A recent Delaware Court of Chancery decision ordered mandatory indemnification based on success in underlying litigation pursuant to DGCL § 145(c), in the matter styled: Brown v. Rite Aid Corporation, C.A. No. 2017-0480-MTZ (Del. Ch. May 24, 2019).
Issue Addressed: Whether dismissal of the underlying litigation based on a technical argument was “success” for purposes of mandatory indemnification under DGCL Section 145(c)–even if all of the arguments in the underlying litigation were not successful?
The procedural history of this litigation involves multiple court decisions in several jurisdictions over the span of a decade. See, e.g., cases cited at footnotes 4, and 13 through 17.
Even though Brown was convicted and sentenced for certain financial crimes in connection with his role as an officer and a director of Rite Aid, in separate civil litigation pursued against him by Rite Aid, Brown was successful in having that litigation dismissed based on technical procedural arguments. See footnotes 18 through 20 and accompanying text.
Key Aspects of Court’s Legal Analysis:
The court began its analysis by explaining that indemnification sought in this matter was based on three separate sources.
First, Brown relied on DGCL Section 145(c) which requires indemnification when a present or former director or officer has been “successful on the merits or otherwise” . . .. The court noted that Section 145(c) is independent and non-exclusive of any right based in the charter, which in turn is independent and non-exclusive of any bylaw right, which in turn is independent and non-exclusive of any contract right, absent specific agreement to the contrary. See Section 145(f), which makes this clear in both the indemnification and the advancement context.
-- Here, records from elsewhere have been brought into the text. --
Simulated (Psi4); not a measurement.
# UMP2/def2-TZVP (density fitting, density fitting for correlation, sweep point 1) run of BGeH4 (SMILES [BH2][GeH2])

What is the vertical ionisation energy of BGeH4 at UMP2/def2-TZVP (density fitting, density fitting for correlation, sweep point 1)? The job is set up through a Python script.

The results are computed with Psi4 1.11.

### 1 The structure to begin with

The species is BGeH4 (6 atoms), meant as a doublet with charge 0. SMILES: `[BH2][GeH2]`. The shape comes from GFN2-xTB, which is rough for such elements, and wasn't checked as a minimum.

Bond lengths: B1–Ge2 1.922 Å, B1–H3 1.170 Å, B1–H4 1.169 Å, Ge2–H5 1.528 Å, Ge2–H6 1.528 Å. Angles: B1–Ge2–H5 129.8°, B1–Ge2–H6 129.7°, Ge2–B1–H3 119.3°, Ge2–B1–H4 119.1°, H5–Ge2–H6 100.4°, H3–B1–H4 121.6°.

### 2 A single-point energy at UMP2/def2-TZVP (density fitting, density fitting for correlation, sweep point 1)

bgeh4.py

The second basis for indemnification in this case was a provision in the corporate bylaws.
The third basis for indemnification sought in this matter was a provision in the corporate charter.
Notably, the court observed that even though Section 145(c), in the current version of the statute, covers officers and directors, the court added :
“But when a corporation has provided other authorized individuals with mandatory indemnification to the fullest extent of the law, then that right extends the mandatory indemnification contemplated by Section 145(c) to those individuals” (citing Dore v. Sweports, Ltd., 2017 WL 415469, at * 18 (Del. Ch. Jan. 31, 2017)).
The foregoing extension of the mandatory indemnification of Section 145(c), which in its current form only benefits directors and officers–to employees, agents and others that are expressly granted indemnification in the bylaws “to the fullest extent allowed by law”–is not well-known even by those familiar generally with the nuances of advancement law in Delaware.
The court explained that Section 145(c) provides for mandatory indemnification for an officer and a director who meets the requirements of the statutory provision, which is when: “a covered person defending himself in a covered proceeding . . . succeeds on the merits or otherwise . . ..” See Slip op. at 10. See also footnotes 39-41.
Other Notable Bullet Points:
· The court recited the public policy rationale behind mandatory indemnification as including the need to encourage capable individuals to serve as corporate directors, which is viewed less as an individual benefit and more as a desirable mechanism in return for greater corporate benefits.
· A key point and an essential aspect of the court’s reasoning is its reliance on an abundance of case law that interprets the “success” requirement in Section 145(c) very broadly. That is, in order to satisfy the requirement of success “on the merits or otherwise” under Section 145(c), one must merely obtain any result in a lawsuit “other than conviction,” which does not equate with moral exoneration, but rather can be satisfied merely from: “escape from an adverse judgment or other detriment, for whatever reason . . ..” See footnotes 54 to 55 and accompanying text.
· Moreover, if such a broad definition of success is achieved, it is not relevant, and the court will not inquire into, whether all arguments were won, or if preliminary motions or other efforts in the underlying litigation failed before the final successful result was reached. See footnote 56 and accompanying text. See also footnotes 72 to 80 and accompanying text.
· The court also granted fees on fees and required Brown to file an affidavit under Rule 88, itemizing the fees for which he seeks indemnification, along with a motion seeking an entry of an order requiring the corporation to indemnify him in the amount specified in the damages motion.